I was trying to do this integral
$$\int \sqrt{1+x^2}dx$$
I saw this question and its' use of hyperbolic functions. I did it with binomial differential method since the given integral is in a form of $\int x^m(a+bx^n)^p\,dx$ and I spent a lot of time on it so I would like to see if it can be done this way and where did I go wrong.
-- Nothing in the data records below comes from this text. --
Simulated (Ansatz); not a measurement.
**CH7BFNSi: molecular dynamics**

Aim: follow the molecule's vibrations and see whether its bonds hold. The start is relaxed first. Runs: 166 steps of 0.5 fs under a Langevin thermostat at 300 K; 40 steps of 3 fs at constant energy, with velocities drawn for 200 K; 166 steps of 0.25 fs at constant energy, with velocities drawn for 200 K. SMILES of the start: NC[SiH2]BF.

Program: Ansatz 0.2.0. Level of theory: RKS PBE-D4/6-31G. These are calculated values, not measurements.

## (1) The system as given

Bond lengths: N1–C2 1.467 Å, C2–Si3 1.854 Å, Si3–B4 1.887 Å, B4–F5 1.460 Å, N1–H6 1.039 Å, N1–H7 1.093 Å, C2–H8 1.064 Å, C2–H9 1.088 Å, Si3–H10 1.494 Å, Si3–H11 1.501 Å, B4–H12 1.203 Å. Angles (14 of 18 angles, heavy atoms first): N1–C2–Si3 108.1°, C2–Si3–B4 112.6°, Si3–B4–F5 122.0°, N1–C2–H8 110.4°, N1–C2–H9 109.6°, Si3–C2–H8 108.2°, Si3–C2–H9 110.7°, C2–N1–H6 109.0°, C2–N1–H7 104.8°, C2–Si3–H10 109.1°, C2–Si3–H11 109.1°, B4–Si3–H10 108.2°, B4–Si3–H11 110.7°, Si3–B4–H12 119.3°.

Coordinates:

$$\int(1+x^2)^\frac{1}{2}dx$$
$m=0$, $n=2$, $p=\frac{1}{2}$
Because $\frac{m+1}{n}+p \in \mathbb Z$ I used substitution $x^{-2}+1=t^2$.
From there I got:
$$-\frac{dx}{x^3}=t\,dt$$
$$x=\frac{1}{\sqrt {t^2-1}}$$
$$t=\frac{\sqrt{1+x^2}}{x}$$
I expanded the original with $x^4$:
$$\int \frac{x^4\sqrt{1+x^2}dx}{x^4}=\int \left(\frac{1}{\sqrt{t^2-1}}\right)^4t(-tdt)=\int\frac{-t^2dt}{(t^2-1)^2}$$
Now I used partial integration:
$u=t$,
$du=dt$,
$dv=\frac{-tdt}{(t^2-1)^2}$,
$v=\frac{1}{2(t^2-1)}$
Then
$$\begin{align}
\int\frac{-t^2dt}{(t^2-1)^2}
&=\frac{t}{2(t^2-1)}-\frac{1}{2}\int \frac{dt}{t^2-1}= \\
&=\frac{t}{2(t^2-1)}-\frac{1}{2}\frac{1}{2}\ln\frac{t-1}{t+1}= \\
&=\frac{\frac{\sqrt{1+x^2}}{x}}{2\left(\left(\frac{\sqrt{1+x^2}}{x}\right)^2-1\right)}-\frac{1}{4}\ln\frac{\frac{\sqrt{1+x^2}}{x}-1}{\frac{\sqrt{1+x^2}}{x}+1}= \\
&=\frac{x\sqrt{1+x^2}}{2}-\frac{1}{4}\ln\frac{\sqrt{1+x^2}-x}{\sqrt{1+x^2}+x}=\\
&=\frac{x\sqrt{1+x^2}}{2}-\frac{1}{4}\ln\frac{\sqrt{1+x^2}-x}{\sqrt{1+x^2}+x}\cdot\frac{\sqrt{1+x^2}-x}{\sqrt{1+x^2}-x}=\\
&=\frac{x\sqrt{1+x^2}}{2}-\frac{1}{4}\ln(\sqrt{1+x^2}-x)^2=\\
&=\frac{x\sqrt{1+x^2}}{2}-\frac{1}{2}\ln(\sqrt{1+x^2}-x)+C
\end{align}$$
The solution is
$$\frac{x\sqrt{1+x^2}}{2}+\frac{1}{2}\ln(x+\sqrt{1+x^2})+C$$
My solution looks very similar, so where did I go wrong?
Best Answer
Solutions are same. Observe that $\sqrt{1+x^2}-x=\frac{1+x^2-x^2}{\sqrt{1+x^2}+x}=\frac{1}{\sqrt{1+x^2}+x}$.